Students, in every country, have a role to play in national politics. What this role is depends on the circumstances and problems in each individual country.

There are those, of course, who would not concede that students should do anything else except to mug. Such people are commonly to be found in the Alliance, many of whose leaders had had a rough time when they appeared before student audiences.

The Alliance attitude is best typified by that of the Mentri Besar of Perlis, Tan Sri Sheik Ahmad, who said in November 1966:
“The University of Malaya, after all, is a government institution. The undergrads should not abuse the privilege they enjoy of studying in it.

“Their duty is to attend lectures, train for their chosen profession and learn, at the same time, to be good citizens.”

In other words, the Sheik Ahmads in the UMNO and the ruling party want all University students to immerse themselves in their books, lecture notes, tutorials and closet themselves from the outside world till after graduation. If any student dares to look up from their studies, and breathed a word of dissent on the way the government is being run, or the direction the nation is heading, then such a student would be guilty, as Tan Sri Sheik Ahmad has described it, of abusing the privilege he enjoys of studying in the University.

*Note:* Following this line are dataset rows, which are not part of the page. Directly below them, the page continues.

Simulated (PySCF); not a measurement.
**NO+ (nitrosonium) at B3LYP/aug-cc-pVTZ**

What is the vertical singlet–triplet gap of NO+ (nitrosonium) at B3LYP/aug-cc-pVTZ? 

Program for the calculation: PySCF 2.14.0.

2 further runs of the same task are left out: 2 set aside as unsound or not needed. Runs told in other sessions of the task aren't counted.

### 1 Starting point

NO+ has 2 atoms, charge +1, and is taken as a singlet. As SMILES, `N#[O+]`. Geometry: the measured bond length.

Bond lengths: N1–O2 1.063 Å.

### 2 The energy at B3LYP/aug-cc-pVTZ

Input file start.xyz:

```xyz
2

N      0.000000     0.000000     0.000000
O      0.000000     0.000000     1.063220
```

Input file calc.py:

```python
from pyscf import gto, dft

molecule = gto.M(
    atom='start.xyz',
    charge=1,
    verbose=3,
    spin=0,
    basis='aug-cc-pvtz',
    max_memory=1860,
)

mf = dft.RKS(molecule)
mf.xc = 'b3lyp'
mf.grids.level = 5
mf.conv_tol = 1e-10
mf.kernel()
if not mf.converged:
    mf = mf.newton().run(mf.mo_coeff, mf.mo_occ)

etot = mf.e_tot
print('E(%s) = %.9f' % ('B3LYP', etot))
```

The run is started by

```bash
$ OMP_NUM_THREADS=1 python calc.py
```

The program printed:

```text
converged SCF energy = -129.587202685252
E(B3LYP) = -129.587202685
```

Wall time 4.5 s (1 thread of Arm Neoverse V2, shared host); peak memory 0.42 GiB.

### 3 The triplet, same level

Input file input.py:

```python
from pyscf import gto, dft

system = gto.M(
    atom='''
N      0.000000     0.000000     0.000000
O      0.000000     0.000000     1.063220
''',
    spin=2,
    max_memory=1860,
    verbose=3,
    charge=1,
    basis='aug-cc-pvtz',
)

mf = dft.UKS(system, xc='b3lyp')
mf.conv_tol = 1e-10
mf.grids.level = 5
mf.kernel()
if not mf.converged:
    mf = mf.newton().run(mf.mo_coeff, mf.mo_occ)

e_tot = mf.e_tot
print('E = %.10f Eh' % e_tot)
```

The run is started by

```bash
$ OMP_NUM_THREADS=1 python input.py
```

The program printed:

If the UMNO leaders have their way, then the University of Malaya will be churning out unthinking and unfeeling engineers, scientists, doctors, economists and teachers, cogs in the wheel, human robots.

For this must be the result of a policy which requires university students, during the most impressionable years of their lives, to stifle their idealism for justice and suppress their instinct for action.

We will have university graduates who have “eyes that see not, ears that hear not, and heart that feels not.” All of them will have been stripped of their social conscience and idealism. Such people will be more than half way to join and defend the Establishment.

This is exactly what the Alliance Establishment wants. Many of Malaysia’s present problems can be traced to the failure of the intelligentsia to take a stand on national issues. Students who become fearful of the shadow of their beliefs will be even more pliable and amenable in adult life.

No one will quarrel with the argument that in an undeveloped country, university education is a privilege, with responsibilities.

The immediate responsibility of a university student is to qualify in his chosen field of study, so that the country gets more engineers, doctors, economists, scientists and technologists to modernise the society.

But an even higher responsibility of university students, precisely because they have been privileged to enjoy greater opportunity, is to serve the nation.

I cannot accept the argument that university students should only mind national problems, after they have graduated.

What good for instance, can an engineer, doctor, economists or scientist do for a country if that country has disintegrated?

The challenge to university students is this: They must qualify for whatever course they have taken on, and yet at the same time, play a useful role in the national affairs of the country.

I have said earlier that the role of students in national politics differ from country to country, depending on the circumstances and problems of individual countries.

We should ask ourselves: What is the fundamental problem facing Malaysia, which transcends party politics and personalities, and which must be the concern of all Malaysia citizens, including students.

In my view, the question is simply this: Whether Malaysia is to become a nation of Malaysians, or whether it is not.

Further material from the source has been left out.